A delegation from Hong Kong dropped into a school in London’s East End that was once in Special Measures to find out how Britain’s “best new PTA” pulled it off to win the national title.

The five visitors from Hong Kong’s Bureau of Education arrived in Brick Lane after reading about last summer’s success by Christchurch CoE Primary when its Parents & Friends Association won PTA-UK’s top award.

Parents made food for the visitors while the school explained how it involved the Spitalfields community to turn round the once-failing primary.

It was in Special Measures just six years ago. Most parents spoke little English, so getting them involved in the school had been difficult.

But the community came forward to form a Parent-Friends association and ran three fundraising events in its first year, planted a garden and started a children’s club with Spitalfields city farm nearby.

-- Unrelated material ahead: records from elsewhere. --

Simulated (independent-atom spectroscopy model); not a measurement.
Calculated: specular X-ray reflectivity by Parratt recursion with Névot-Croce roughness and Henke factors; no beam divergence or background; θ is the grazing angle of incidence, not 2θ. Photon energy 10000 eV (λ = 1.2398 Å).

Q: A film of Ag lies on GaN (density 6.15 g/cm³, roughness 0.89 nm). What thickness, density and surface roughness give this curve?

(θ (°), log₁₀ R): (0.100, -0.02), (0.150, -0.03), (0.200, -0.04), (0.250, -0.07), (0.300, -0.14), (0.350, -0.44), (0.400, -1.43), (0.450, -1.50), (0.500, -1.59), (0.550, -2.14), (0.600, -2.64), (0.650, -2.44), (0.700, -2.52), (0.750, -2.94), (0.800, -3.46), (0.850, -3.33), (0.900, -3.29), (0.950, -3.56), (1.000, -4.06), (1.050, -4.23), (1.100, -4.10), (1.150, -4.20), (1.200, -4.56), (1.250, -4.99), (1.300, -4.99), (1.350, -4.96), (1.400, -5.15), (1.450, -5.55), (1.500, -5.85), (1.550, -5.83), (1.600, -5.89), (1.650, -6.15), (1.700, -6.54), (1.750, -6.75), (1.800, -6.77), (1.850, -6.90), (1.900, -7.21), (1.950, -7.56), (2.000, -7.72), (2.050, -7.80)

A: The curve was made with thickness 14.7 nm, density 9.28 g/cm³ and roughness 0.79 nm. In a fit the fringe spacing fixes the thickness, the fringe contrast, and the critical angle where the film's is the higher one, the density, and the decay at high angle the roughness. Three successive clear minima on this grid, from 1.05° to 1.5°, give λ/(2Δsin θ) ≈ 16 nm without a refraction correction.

The Friends’ committee also raised funds for a new playground, which is being completed later in the year, and approached multi-national companies on the school’s doorstep to get corporate sponsorship for further events.

The delegation said it was keen to put what it had learned on the visit into practice back in Hong Kong.

The 300-year-old school nestled in the middle of Brick Lane’s Curry Mile is “almost invisible to most passers-by,” one of last summer’s PTA-UK judges said. Now Christchurch has the attention of top educationalists the other side of the world.